There are three main types of asbestos still found in premises: 'blue asbestos' (crocidolite), 'brown asbestos' (amosite) and 'white asbestos' (chrysotile). It is now illegal to use asbestos in the construction or refurbishment of any premises, but many thousands of tonnes of it were used in the past and much of it is still in place. As long as it is in good condition, and is not being or going to be disturbed or damaged, there is no risk. However if it is, it can become a danger to health, because asbestos fibres are released into the air and people can breathe them in.

Who is at risk?

Anyone who uses your premises - who disturbs asbestos that has deteriorated or has been damaged and is releasing fibres - can be at risk as they may breathe in asbestos fibres during their day-to-day work.

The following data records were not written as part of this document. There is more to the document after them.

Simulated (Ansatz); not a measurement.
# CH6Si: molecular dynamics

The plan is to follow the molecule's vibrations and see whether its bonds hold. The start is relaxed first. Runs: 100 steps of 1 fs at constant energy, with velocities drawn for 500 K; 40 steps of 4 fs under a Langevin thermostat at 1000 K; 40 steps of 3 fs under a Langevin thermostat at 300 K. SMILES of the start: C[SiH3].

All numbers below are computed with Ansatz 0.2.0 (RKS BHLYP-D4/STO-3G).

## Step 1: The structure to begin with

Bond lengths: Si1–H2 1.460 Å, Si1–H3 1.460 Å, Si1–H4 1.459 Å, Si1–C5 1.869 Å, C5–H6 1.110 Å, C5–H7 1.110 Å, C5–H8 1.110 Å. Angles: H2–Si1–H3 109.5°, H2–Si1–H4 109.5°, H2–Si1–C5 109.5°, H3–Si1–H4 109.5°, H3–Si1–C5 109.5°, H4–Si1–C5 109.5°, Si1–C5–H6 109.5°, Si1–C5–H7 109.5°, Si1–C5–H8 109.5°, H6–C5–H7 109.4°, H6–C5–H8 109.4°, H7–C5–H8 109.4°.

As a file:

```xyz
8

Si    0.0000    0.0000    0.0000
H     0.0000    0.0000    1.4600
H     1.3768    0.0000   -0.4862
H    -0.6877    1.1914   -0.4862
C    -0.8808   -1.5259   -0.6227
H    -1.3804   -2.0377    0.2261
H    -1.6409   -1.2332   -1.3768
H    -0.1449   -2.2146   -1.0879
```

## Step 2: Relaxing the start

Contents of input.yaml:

Where is asbestos found in buildings?

Some asbestos containing materials (ACMs) are more vulnerable to damage and more likely to give off fibres than others. In general, the higher the percentage of asbestos, the more easily the material can be damaged. Asbestos insulation and lagging can contain up to 85% asbestos and are most likely to give off fibres. Work with asbestos insulating board can result in equally high fibre release if power tools are used. Asbestos cement contains only 10-15% asbestos and will only give off fibres if badly damaged or broken.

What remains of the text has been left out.